Professor Tom Rochon featured in NYIT's "Five Questions" Series
Posted: Wednesday, December 31, 1969 7 p.m.
"Teaching, Building and Globetrotting”
Associate Professor Tom Rochon attributes his passion for "green" architecture to his days in the U.S. Peace Corps in Tunisia. Recently, Tom shared those adventures and the projects he designed there with the NYIT community in a lecture entitled “Insights: Revisiting Tunisia” at the Manhattan campus. He also discussed how those post-college years abroad shaped his life, his architecture, and his teaching.
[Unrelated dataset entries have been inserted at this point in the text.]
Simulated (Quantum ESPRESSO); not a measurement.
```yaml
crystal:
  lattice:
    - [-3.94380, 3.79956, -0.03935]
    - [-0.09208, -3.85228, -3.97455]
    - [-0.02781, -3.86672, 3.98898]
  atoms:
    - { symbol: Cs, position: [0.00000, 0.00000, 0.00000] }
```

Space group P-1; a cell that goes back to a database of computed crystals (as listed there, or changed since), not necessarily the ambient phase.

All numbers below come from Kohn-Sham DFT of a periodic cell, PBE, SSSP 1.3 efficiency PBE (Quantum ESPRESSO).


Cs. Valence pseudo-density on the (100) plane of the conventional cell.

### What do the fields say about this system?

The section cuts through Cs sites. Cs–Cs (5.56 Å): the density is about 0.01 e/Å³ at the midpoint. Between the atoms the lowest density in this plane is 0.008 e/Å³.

Tom says that as a boy growing up in Detroit, he spent hours sketching designs. “I wanted to be an architect for as long as I can remember; it was almost chosen for me. I liked math and liked to draw and plan,” he says. After graduating from the University of Miami’s School of Architecture, “I thought I could either work in an office or go to Tunisia and become an architect,” says Tom. “At that time, alternative lifestyles were gaining popularity, and I wanted an alternative lifestyle.”
In 1969, he returned to the U.S. and became an associate with Richard Moger FAIA, where he continued to do international work. In 1976, he started his own firm, Thomas Rochon Associates, in SoHo, and focused on recycling and rehabilitating historic structures. A year later, he joined NYIT as an adjunct associate professor and since then has been very involved in curriculum planning in addition to teaching future architects.
1. How did your time in Tunisia influence your career and your architecture?
Sustainable architecture has always been part of my practice, and it started from my days in Miami, which has a hot wet climate, and Tunisia, where there is a hot arid climate. After returning from Africa, I settled in New York, and eventually started my firm in SoHo recycling loft buildings and turning those into studios.
2. How have you taken your work experience to the classroom?
All of my courses are organized around sustainability. In 1978, I wrote the curriculum for “tropical architecture” at NYIT, and I’ve been a faculty advisor for the U.S. Department of Energy’s Solar Decathlon contests we entered in 2005 and 2007.
3. What are your goals and plans for this academic year?
In past years, I’ve taught site planning, but this year, we changed that to “environmental site planning.” I collaborated with Michele Bertomen, associate professor of architecture, in drafting an outline for a new course called “Ecology of Architecture.” This semester, we also started a course called “Solar Decathlon” via distance learning, where we are asking students for proposals for Solar Decathlon 2011. Our strategy is to give the students ownership of the competition.
4. When you aren’t designing buildings or teaching, what are you involved in?
I’m actively involved in activities around the world. The United Nations contracted me to help the Tuvalu Islands in the South Pacific create a master plan for tackling problems related to global warming. I am trying to introduce it to the curriculum so students have a chance to work on this. Several years ago, I went to Bali for a conference on sustainable architecture sponsored by the U.N. and presented a design for a village for indigenous people that was later built in Johannesburg, South Africa. I also was part of a conference that planned a holistic center on an organic coconut farm in Brazil. Here, closer to home, I founded the Fort Royal Foundation Inc., a non-profit that specializes in preserving architecture in Mohawk County, N.Y.
5. What inspired the “Insights: Revisiting Tunisia” lecture?
I returned to Tunisia last May for the 40th anniversary of completing my projects there. As I reflected upon the 40th anniversary of the many events in 1969, including Woodstock, the Vietnam War demonstrations, Monty Python, and the first moon landing, it struck me that I finished the projects in Tunisia that same year. When I returned, I discovered that the town of Houmt-Souk [Tunisia] had doubled in population, but the character and the culture haven’t changed.